SCOTLAND’S success in the pool at the Commonwealth Games and elsewhere saw medals galore brought back from the Gold Coast.
Some 44 medals were won by Team Scotland with fully a quarter of them won in swimming and diving.
Now a swimming coach respected as a top trainer in the corporate world, Dr Richard Norris, says that the success of Team Scotland, and particularly the aquatics athletes, could inspire Scottish businesses to excellence.
Dr Norris is a trainer at Kissing With Confidence, the Glasgow-based training agency. He has worked as a veterinarian in Canada, an army veterinary officer in the UK, and a competitive swimmer for 23 years, as well as a licensed swimming coach.
He has worked with businesses from small and medium-sized enterprises (SMEs) to FTSE 100s to public sector organisations.
He told The National: “As a swimmer and coach, I’ve been glued to the performances coming out of this year’s Commonwealth Games on the Gold Coast. I’ve especially enjoyed the stellar performance from Scotland’s swimming team, coached by Alan Lynn, a man I’ve been lucky enough to meet and speak with on several occasions.
“Looking at how the record- breaking Team Scotland has exceeded everyone’s expectations, and returned with a triumphant overall haul of 44 medals, including 11 for swimming to boot, I can’t help but think that there are lessons here to be learnt by Scottish businesses.
“As Alan said about the Scottish swimmers, the success comes – in part – from the attitude. The team doesn’t care what everyone else thinks. They care about being the best they can be on the day; and that doesn’t come without training.
“My mantra, in the pool or the boardroom, has always been ‘Train as you race, and race as you train’.
“The army worded it slightly differently, saying ‘Train hard, fight easy’, but the point remains that, for a race, the plan has been in place for nearly a four-year cycle, honed to an edge, and practised until it’s more than second nature,” he added. “The swimmers on the podium are there because they planned for it, they rehearsed it, and they made it happen.”
The key to success in business is planning, says Dr Norris: “What a lot of SMEs, particularly around the three- to five-year mark, fail to anticipate is that plans need rehearsing, updating, and maintaining. A plan is a living thing that changes with the circumstances of the business, and ownership needs to be taken.

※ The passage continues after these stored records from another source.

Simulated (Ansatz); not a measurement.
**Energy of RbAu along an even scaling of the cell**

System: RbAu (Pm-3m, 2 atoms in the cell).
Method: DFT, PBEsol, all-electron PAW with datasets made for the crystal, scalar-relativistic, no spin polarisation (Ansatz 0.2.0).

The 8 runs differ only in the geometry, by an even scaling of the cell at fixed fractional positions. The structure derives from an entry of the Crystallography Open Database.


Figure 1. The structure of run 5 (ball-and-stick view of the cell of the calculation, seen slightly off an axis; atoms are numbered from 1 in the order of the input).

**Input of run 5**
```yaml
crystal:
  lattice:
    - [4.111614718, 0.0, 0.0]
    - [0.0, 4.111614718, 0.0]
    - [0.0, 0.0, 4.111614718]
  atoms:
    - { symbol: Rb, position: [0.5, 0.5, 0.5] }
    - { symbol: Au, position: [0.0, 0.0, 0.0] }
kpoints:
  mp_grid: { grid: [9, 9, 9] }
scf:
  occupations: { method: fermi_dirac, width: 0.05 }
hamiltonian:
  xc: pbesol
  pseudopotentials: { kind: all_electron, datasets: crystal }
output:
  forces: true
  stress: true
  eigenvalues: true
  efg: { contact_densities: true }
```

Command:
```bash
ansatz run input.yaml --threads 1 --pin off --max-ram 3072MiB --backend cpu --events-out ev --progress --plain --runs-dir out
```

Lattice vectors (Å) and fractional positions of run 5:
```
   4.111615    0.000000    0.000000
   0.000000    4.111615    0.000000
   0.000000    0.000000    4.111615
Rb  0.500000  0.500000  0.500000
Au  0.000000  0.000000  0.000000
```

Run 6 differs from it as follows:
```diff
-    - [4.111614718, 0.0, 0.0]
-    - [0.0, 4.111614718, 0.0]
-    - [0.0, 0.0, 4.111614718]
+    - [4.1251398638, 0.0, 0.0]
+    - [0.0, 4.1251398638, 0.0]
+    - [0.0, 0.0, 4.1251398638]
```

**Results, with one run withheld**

“Success in business comes from preparation, built upon a solid foundation of hard work and commitment. Alan said this was the key to the medals earned by our swimmers, and I’ve asserted the same in books and blogs over the years.
“The most important trait a leader in business can have is commitment.
That said, it goes further. The team had a watch phrase, which was RPE, Relentless Pursuit of Excellence, and I think it is a superb reminder of the qualities that should be at the forefront of the business mind.
“Relentlessness speaks for itself. There can be no giving up once a goal is set. The actions needed to achieve the goals of the business are part of the equation, but a good leader will be more than that. They will embody the true and lasting change that underpins success,” he added.
“Pursuit is sometimes seen as undesirable, because no business wants to say it is chasing innovation, or chasing market share, rather than leading.
“Everyone likes to think they are at the ‘front of the pack’. But true pursuit means that the one you are chasing is yourself.”